And with that chunk of code, I was able to convert my 54 page document into a 4 hour long .wav file (over 600 MB) that I used another software package to convert to .mp3 (200 MB). The voice is a bit robotic but not too bad, I just hope the content that I converted (a database specification standard) doesn’t put me to sleep while I drive.

Quick & Dirty arcpy: Autopan ArcMap using arcpy

Question: How do I get ArcMap to automatically pan through an area.

As I mentioned in a previous post, I recently had the need to have ArcMap automatically pan through a project area. My first attempt was to print a series of data-driven pages (using a fishnet polygon layer as the index) this but that did not accomplish what I needed so I switched to arcpy, which made the task simple enough. Nothing special or tricky about this code, but just did not find it anywhere else.

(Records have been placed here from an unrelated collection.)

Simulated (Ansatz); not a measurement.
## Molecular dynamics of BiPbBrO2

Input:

The one thing to note is that I have a 1 second pause between pans–this was to allow image tiles to download. You will need to adjust the delay to meet your needs. The toolbox and code can also be downloaded.

import sys,arcpy,datetime
inLayer = sys.argv[1]

def printit(inMessage):
    print inMessage
    arcpy.AddMessage(inMessage)

mxd = arcpy.mapping.MapDocument("CURRENT")

arcpy.MakeFeatureLayer_management(inLayer, "indexLayer")
cur=arcpy.SearchCursor("indexLayer")

df = arcpy.mapping.ListDataFrames(mxd)[0]
newExtent = df.extent

iCount = 0
iTotal = (arcpy.GetCount_management("indexLayer").getOutput(0))

for row in cur:
    thisPoly = row.getValue("Shape")
    newExtent.XMin, newExtent.YMin = thisPoly.extent.XMin, thisPoly.extent.YMin
    newExtent.XMax, newExtent.YMax = thisPoly.extent.XMax, thisPoly.extent.YMax
    df.extent = newExtent
    time.sleep(1)
    iCount+=1
    printit("Panned to feature {0} of {1}".format(iCount,iTotal))

del row
del cur

Building a local, permanent cache of Bing Imagery.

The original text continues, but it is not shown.